'Elaine Stritch: Shoot Me': The Broadway legends keeps on keeping on
[Grade: B] Elegant yet eminently silly in that mega-loaded old New Yorker sort of way, Stritch, an Emmy and Tony winner whose career launched in the 1940s, has always been at her best when somebody's watching.

City Paper grade: B
A long, fertile career in any line of work is an accomplishment worth toasting, but at some point, the plaudits become patronizing. Nowhere is this more blatant than in showbiz, subsidized by youth-covetous actors who elevate the act of “honoring” lifetime achievements into a self-serving art form. It doesn’t seem intentional, but such pro-level condescension is the underwire of Chiemi Karasawa’s docu-feature on Elaine Stritch, the sandpaper-tongued octogenarian who personifies a long-gone era of American entertainment.

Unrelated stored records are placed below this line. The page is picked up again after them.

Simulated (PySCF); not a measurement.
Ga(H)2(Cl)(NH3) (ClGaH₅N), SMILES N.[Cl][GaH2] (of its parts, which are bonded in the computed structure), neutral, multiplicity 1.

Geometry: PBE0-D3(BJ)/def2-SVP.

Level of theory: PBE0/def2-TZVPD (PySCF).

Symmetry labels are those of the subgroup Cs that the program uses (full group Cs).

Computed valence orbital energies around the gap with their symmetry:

Elegant yet eminently silly in that mega-loaded old New Yorker sort of way, Stritch, an Emmy and Tony winner whose career launched in the 1940s, has always been at her best when somebody’s watching. This includes the Shoot Me crew, which she hews to like a dance partner at a dress rehearsal. Wrapped in posh fur, she emerges from her home at the Carlyle Hotel early in the doc, practicing one-liners and hamming it up with pedestrians every six steps. (At one point, she gives the cameraman unsolicited notes on how to record her opening a package of English muffins.)
But Karasawa also applies a diligent eye to Stritch in quieter times, revealing cracks in her subject’s constitution. Proud of her tough public persona (“I like the courage of age,” she proclaims), Stritch is much more insecure in private, brought to chilling hysterics by her own mortality. Struggling to memorize the lyrics for a touring Sondheim revue, she’s challenged by her fading health, questioning why she’s still chugging along — even though she knows it’s because she needs artistic affirmation the way a plant needs sunlight.
Julie Keyes, who met Stritch in Alcoholics Anonymous, describes her longtime friend as “a Molotov cocktail of madness, sanity and genius,” and it’s easily the most honest talking-head description of the performer’s proclivities. The rest of the celebrity commentary, from the likes of Tina Fey, Nathan Lane, Alec Baldwin and John Turturro, comes off as a series of soft pats to granny’s head. They fawn over her truthfulness and authenticity, coming just short of calling her a hero, as if some sort of mystic energy is rewarding her brassiness with longevity. Karasawa does the more respectful thing by letting Stritch speak for herself.